National Report

Amendment defeat may end deficit

WASHINGTON - Even though the balanced-budget constitutional amendment was designed to pressure lawmakers to eliminate federal deficits, its all-but-certain defeat may do the same thing.

That's because in opposing the amendment, President Clinton and some lawmakers have argued that what's needed to balance the budget by 2002 is a will to make tough political choices, not a revision of the Constitution.

The upcoming effort to strike a bipartisan budget-balancing deal will be the chance to prove that argument - especially for returning members of Congress who oppose the amendment but want to cast a "yes" vote this year for eliminating deficits.

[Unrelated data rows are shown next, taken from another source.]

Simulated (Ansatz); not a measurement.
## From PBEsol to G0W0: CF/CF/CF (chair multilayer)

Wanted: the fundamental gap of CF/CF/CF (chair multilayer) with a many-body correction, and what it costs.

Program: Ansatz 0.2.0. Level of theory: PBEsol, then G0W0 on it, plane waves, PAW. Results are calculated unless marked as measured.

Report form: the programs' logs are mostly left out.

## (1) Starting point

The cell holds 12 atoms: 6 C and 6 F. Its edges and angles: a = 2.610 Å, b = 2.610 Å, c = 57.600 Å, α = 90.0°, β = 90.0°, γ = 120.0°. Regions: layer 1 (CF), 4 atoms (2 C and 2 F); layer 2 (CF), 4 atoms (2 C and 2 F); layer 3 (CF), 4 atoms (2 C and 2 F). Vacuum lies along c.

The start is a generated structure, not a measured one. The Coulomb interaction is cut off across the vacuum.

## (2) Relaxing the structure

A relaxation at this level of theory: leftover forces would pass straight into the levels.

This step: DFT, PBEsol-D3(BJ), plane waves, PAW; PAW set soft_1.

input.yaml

"The pressure is on them to be very supportive of an honest budget attempt," said Rep. Charles Stenholm, (D-Texas), a sponsor of the amendment.

"He's put in a position where it's kind of, 'Show me, Mr. President,"' Senate Budget Committee Chairman Pete Domenici (R-N.M.), another amendment supporter, said of Clinton.

The Senate continued debating the amendment yesterday, a day after Sen. Robert Torricelli (D-N.J.), sounded its likely death-knell by saying he would vote against it. Barring unexpected 11th-hour switches, that would make the final vote 66-34 for it - one shy of the two-thirds majority needed for constitutional amendments.

Clinton's approval reaches 60 percent

WASHINGTON - President Clinton is drawing high marks for his job performance despite swirling questions over campaign financing, Whitewater and his personal life, a new poll says.

The Pew Research Center survey found people are hearing a drumbeat of negative news about the president but, so far, it doesn't seem to matter.

"The American public has no nerve endings," said Andrew Kohut, survey director. "They overwhelmingly told us all they hear about Bill Clinton is scandal," then gave him a thumbs up.

Overall, 60 percent approved of the way Clinton is handling his job, a record in Pew polls and up one point from one taken the week before his second-term inauguration. Thirty-two percent disapproved, also up one point.

The new survey was taken from Thursday to Sunday, amid continuing revelations about Democratic money raising but before the release of documents showing Clinton's direct involvement in offering big donors White House access.

In a USA Today-CNN-Gallup poll done after that disclosure, 42 percent said Clinton was wrong to invite large contributors to stay in the Lincoln Bedroom.

King widow makes case for Ray trial

MEMPHIS - Seven previous times over the past 28 years - beginning three days after James Earl Ray entered his guilty plea for the assassination of Martin Luther King Jr. in March of 1969 - Ray or his lawyers have petitioned the courts for a trial. Seven times he has been flatly refused. But two factors have brought a new urgency to the case: Ray's rapidly declining health from a liver ailment and the participation, for the first time, of the King family.

In an achingly emotional scene in Brown's court last Thursday, King's widow, Coretta Scott King, appealed to the judge to "bring some sense of closure to the pain we have endured."